Rep. Roberts urges Congressional Action to Oppose Canadian Nuclear Waste Site
State Representative Sarah Roberts (D-St. Clair Shores) introduced a resolution today urging Congress to oppose Ontario Power Generation’s proposed underground nuclear waste repository in Ontario, Canada. The repository, or long-term storage site, is being proposed to store low and intermediate levels of radioactive waste less than a mile from Lake Huron’s Canadian shore and only 440 yards below lake level. Radioactive waste can remain dangerous for about 100,000 years, contaminating the surrounding area if not properly contained.
“Millions of Michigan citizens who live downstream from the proposed radioactive waste site get their drinking water from Lake Huron and Lake St. Clair,” said Roberts. “This site is dangerously risky to the public’s health and the quality of our water. I just don’t understand their logic.”

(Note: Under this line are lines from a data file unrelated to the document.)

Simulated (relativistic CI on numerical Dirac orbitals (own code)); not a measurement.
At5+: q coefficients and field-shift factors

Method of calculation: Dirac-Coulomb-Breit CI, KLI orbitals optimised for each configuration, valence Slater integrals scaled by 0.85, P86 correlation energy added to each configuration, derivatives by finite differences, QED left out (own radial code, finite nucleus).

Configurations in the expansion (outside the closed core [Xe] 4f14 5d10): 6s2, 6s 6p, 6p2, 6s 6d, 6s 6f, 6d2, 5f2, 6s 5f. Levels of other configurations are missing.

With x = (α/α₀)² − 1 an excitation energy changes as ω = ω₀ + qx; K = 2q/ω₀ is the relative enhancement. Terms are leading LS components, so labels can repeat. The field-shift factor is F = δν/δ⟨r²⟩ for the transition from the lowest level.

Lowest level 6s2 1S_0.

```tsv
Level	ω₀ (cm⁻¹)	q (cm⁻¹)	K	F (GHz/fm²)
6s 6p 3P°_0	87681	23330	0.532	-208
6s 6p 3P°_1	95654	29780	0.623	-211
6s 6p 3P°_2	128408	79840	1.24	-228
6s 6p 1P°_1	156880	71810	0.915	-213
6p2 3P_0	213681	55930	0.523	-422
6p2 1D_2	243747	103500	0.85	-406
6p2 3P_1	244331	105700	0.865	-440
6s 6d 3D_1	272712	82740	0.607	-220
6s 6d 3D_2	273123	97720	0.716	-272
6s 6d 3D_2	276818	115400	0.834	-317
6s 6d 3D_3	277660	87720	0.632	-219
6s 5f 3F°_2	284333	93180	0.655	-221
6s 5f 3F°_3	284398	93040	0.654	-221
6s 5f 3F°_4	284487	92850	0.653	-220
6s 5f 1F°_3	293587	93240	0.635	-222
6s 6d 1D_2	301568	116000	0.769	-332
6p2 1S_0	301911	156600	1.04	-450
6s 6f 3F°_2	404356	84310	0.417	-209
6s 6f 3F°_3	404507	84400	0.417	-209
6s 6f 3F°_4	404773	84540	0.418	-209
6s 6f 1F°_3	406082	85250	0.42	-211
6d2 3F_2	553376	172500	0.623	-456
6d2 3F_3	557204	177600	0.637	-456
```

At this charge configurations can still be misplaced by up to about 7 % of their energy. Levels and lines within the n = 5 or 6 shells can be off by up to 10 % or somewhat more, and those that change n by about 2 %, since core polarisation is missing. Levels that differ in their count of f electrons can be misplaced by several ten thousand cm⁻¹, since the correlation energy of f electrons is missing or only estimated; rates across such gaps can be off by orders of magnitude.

Drinking water isn’t the only thing that will be impacted. Tourism and agriculture are two of Michigan’s top industries that could also be devastated if the waste site leaks. Roughly 96 million travelers visit Michigan travel destinations each year, and Michigan’s agriculture industry adds more than $91.4 billion to the state’s economy.
A similar resolution passed by the Michigan Senate in early June urged careful review of the proposed underground nuclear waste repository in Ontario and memorialized the U.S. Congress to do all it can to see that Michigan’s concerns are fully addressed.
Rep. Roberts’s resolution would ask Congress to oppose Ontario Power Generation’s planned repository and instead seek other alternatives. The intent of the resolution is for Canada to take into consideration the concerns of Michigan and the citizens of the United States.
“Along with Canada, we have a responsibility to protect our Great Lakes water and the health of Michigan’s citizens now and for future generations,” Roberts continued.
Current Michigan law prohibits the disposal of radioactive waste of any site within 10 miles of the Great Lakes and certain other major bodies of water connected to them.